Up-cycled Art Cards~
This past weekend I attended one of my favorite festivals, the Cooper Young Festival. I am always interested in seeing what local artists are creating. Each year, in addition to whatever purchases I make, I manage to take home a handful of business cards. Although I may not leave with an artist's piece, having their information allows me to visit their sites so I can get a full picture of their work as well as learn about future venues that they are planning.
Typically, after going to an artist's page and thoroughly enjoying my "at home" art viewing, I put the business cards in my recycling bin. It always makes me feel a little strange. After all, these folks spent good money on these portable advertising units.
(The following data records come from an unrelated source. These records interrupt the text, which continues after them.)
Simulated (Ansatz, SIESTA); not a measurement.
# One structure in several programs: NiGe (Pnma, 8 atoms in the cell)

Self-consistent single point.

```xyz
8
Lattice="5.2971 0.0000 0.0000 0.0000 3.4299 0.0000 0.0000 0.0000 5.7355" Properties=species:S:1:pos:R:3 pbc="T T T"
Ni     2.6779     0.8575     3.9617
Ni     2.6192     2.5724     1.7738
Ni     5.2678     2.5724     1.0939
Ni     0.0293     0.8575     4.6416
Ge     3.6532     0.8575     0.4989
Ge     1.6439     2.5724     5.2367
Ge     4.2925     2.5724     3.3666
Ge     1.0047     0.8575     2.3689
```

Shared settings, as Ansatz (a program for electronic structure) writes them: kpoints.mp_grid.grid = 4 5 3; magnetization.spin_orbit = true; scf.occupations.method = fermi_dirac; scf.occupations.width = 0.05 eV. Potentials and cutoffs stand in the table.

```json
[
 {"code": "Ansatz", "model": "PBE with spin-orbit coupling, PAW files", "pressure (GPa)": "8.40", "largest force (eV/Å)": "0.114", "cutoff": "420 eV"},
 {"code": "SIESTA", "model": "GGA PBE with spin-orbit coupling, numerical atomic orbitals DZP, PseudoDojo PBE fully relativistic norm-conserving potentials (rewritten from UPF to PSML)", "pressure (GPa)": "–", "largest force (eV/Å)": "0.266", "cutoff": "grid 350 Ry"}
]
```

Since the graphics are typically pretty nice,
I decided to try something different this year. I asked an art buddy of mine if she had ever heard of anyone altering business cards. She told me to "Google" it. Well, there just was not much out there. So I decided to "do my own thing". I would loved to have shown you the before shots of each business card, but I felt that might not be appropriate. Although most artists might enjoy the free advertising, many might not enjoy seeing their "original" graphics manipulated.
To alter each business card I began by lightly sanding the entire surface of the card with very fine sandpaper, hitting the corners a little heavier. I also rubbed harder on personal information like phone numbers and addresses.*if you recognize one of your cards in this collection, please know that none will be sold for profit.
I then took some rubber stamps and StazOn ink and stamped words and various images to create
a pleasing arrangement of patterns and colors.
When I was satisfied with how things looked, I took a small sea sponge and rubbed it through my Stampin' Up! creamy caramel water-based dye ink. I ran my inked up sponge around the edges of the cards to give them an aged feel. For some cards, I rubbed the sponge across the entire surface of the card.
My husband, who witnessed this little project, said that he was glad that I was
"so easily entertained".
I told him that it was more fun than a
"Barrel of Monkeys".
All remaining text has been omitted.